I recently visited Yellowstone, the oldest national park in the US, and am still hungover on its beauty. A disclaimer: the park is huge, and a leisurely trip would definitely need more days. Having said that, you can still manage to cover most spots in 3 days. So fasten your seat belts; its going to be a long drive!
There are multiple entrances to the park, the North and West ones being the most popular ones. We drove from Salt Lake city to our cabin near the West entrance of Yellowstone. Our adventures started early at 6 am (still not early enough) the next morning with a drive down to Lamar valley in the hope of spotting some rare wildlife. What impressed me the most was the diversity of landscape throughout the park. Sitting atop a volcanic hotspot, it has literally everything: geysers, fumaroles, thermal pools, valleys, lakes, rivers, and canyons. And there is at least one animal you will absolutely not miss there – bisons, who are literally everywhere in the park! After spotting hundreds of bisons, we covered the North loop in the remaining day: Mammoth Springs, Norris basin, Artist point and Inspiration point at the Grand canyon of Yellowstone. In case you want to cut-off some place from this list, my personal suggestion would be Mammoth springs. It was out of the way and eventually not as impressive as some other places. A visit to the Artist point is a MUST; the view of yellow mountains with waterfall cutting through them is incredible.
The next day was entirely dedicated to the West loop: Grand prismatic spring, Old Faithful geyser, Yellowstone Lake, and Hayden valley. The Grand prismatic spring, and many of the other thermal pools, are beautiful compilations of colored microbial mats. The Old faithful geyser, named so because of its predictable eruption times, erupts every 90 min. Try to coordinate your visit to the Old Faithful with the eruption time of Grand geyser. The Grand geyser is in the same basin as Old faithful (10 min walk), but has a huge error window, i.e., it can go off after a gap of 4-7 hrs. If you do manage to see it, it is spectacular! Although we had just walked away impatiently, we luckily witnessed its fierce eruption from a distance for about 12 min.
The Yellowstone lake and Hayden valley are great for a relaxing, scenic drive, especially in the evening. The Hayden valley is another famous spot for animal sightings. We had given up on any possibility of sightings after waiting there for an hour with a huge crowd, all staring at a dead bison carcass across the hill in the hope that it would lure the wolves and bears. And as we left disappointed after sunset, lady luck finally smiled upon us: a wolf had killed an elk across the stream, creating a huge traffic block. We raced out of the car and finally saw the predator feast on its kill! As a bonus, a black bear came along out of nowhere for a drink, thus, quenching everyone’s thirst for animal sightings. Absolutely marvelous and lucky day; not for the elk, of course!

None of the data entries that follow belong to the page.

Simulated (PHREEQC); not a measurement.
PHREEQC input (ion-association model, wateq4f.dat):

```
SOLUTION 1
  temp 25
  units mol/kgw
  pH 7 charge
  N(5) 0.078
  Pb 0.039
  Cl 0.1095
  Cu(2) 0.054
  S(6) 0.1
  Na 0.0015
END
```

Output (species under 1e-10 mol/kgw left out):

The last day was supposed to be a hike up to Fairy falls, which includes a point where you get a great top-view of the Grand prismatic spring. Unfortunately, the road was closed for repairs, so we had to ditch it. We drove through Teton National Park to Salt lake city. This route is longer, but it was insanely scenic! We drove through mountains and fields, amidst rainbow, sunset, and fireworks; totally worth the extra time.
Finally, some parting tips for trip planners:
- Reach Lamar valley before sunrise for best chance of animal sightings. If you are not a morning person, aim for sunset when animals get out for a drink.
- Definitely bring along your binoculars!
- Check the eruption timings of Old faithful beforehand (they are pretty accurate) to plan the rest of your day accordingly.
- If you visit National parks (even small ones) frequently, the Annual park pass, covering two owners, might work out cheaper.